THAT looks like a large step backward for Iraq could become a small step forward.
For now, Baghdad's challenges to coalition flights in the Western-imposed no-fly zones over Iraq have stopped. Iraq is once again guaranteeing the safety of United Nations flights carrying weapons inspectors. Fifty-two UN officials and staff, part of the first returning inspection team, arrived yesterday.
Yet events of the past week, particularly the United States-led bombing attacks that Iraq says killed 45 people, have placed new strains on the Gulf war coalition. That wear and tear may in time lead to the kind of give-and-take dialogue with Iraq that Baghdad has long pushed for without success, some analysts say.
Of the five permanent members of the United Nations Security Council, the Russian Federation has been the most openly critical of the coalition raids. While still insisting on Baghdad's compliance with UN resolutions, Moscow says further military action must come directly from Council decisions.
While the French government officially supported the raids, one key government leader said any more attacks must be "appropriate and in proportion" to Iraq's UN violations. British Prime Minister John Major is said to have urged restraint in his several pre-raid chats with former President Bush. But Mr. Major reiterated his support Wednesday, countering French concerns by saying the attacks were "within international law" and "wholly justified."
The most serious chinks in the armor of the two-year-old coalition lie in the Arab world. Egypt, Syria, and Jordan have criticized the raids. Saudi Arabia and Turkey, which have provided air bases for coalition patrols, complain that the Security Council lacks evenhandedness.
"The Arabs are moving backward, each to some degree for their own reasons," says Richard Murphy, former US ambassador to Syria and Saudi Arabia and senior fellow for the Middle East with the Council on Foreign Relations.
"We [the US] have to be concerned about keeping the largest possible number of countries supportive of our actions. Close consultations is the clear message for the new administration."
Dr. William Griswold, an Arab history expert at Colorado State University, says the US needs to convey the idea that Americans do not view the Gulf war and UN demands on Iraq as a Christian vs. Islamic issue, as he says many Muslims have begun to assume.
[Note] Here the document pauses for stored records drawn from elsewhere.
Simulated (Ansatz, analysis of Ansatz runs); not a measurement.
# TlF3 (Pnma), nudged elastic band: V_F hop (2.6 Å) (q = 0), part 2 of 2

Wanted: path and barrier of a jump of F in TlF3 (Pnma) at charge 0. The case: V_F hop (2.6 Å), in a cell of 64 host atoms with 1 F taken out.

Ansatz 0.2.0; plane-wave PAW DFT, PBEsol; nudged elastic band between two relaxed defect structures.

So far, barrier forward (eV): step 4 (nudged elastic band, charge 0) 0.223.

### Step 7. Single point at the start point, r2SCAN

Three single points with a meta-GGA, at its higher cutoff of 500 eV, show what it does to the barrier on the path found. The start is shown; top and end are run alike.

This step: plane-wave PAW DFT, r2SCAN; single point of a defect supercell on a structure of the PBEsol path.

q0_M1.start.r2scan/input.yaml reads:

ONE key question Clinton faces is whether to continue the Bush administration policy tying the fall of President Saddam Hussein's government to any lifting of economic sanctions on Iraq. Just before moving to Washington, Clinton backed away from a comment made in an interview that suggested he was open to normalizing relations with Iraq.
"The ouster-of-Saddam factor is in the, `Wouldn't it be nice?' category," Ambassador Murphy says. "Will Clinton be prepared at some time in the future, when everyone agrees that Iraq has finally fully implemented the UN resolutions, to vote ... in favor of lifting the economic embargo? That's the question - and that may be really what the dialogue [desired by Iraq] is being sought for."
"That's the essential policy decision the new administration has to make," agrees F. Gregory Gause III, a Council on Foreign Relations fellow in Arabic and Islamic Studies.
The Vatican, at Iraq's request, appealed Jan. 20 to UN Secretary-General Boutros Boutros-Ghali for a dialogue with Council members. But there is no sign the UN is in any hurry to talk. Diplomats say Iraq knows what it must do. Baghdad, they say, still does not recognize the new border with Kuwait, represses its Iraqi minorities, disputes the no-fly zones over its territory, and has harassed UN weapons inspectors.
One diplomat says he saw no sign of a "serious rift or division" in coalition strategy on Iraq during this week's private Security Council meeting on the subject. One key Council ambassador, he says, said that any dialogue with Iraq would have to be based on a concrete proposal and be "worth something."
Still, any UN or US dialogue with Iraq is apt to come later rather than sooner.
"The time is not yet ripe for a dialogue with Saddam," says Richard Ullman, professor of international affairs at Princeton University.
"I think there has to be a substantial record of compliance over time before that can open up," he adds.
Many analysts expect to see a "charm offensive" by Iraq over the next few months. Yet few of them doubt that more tough challenges for the Security Council lie ahead.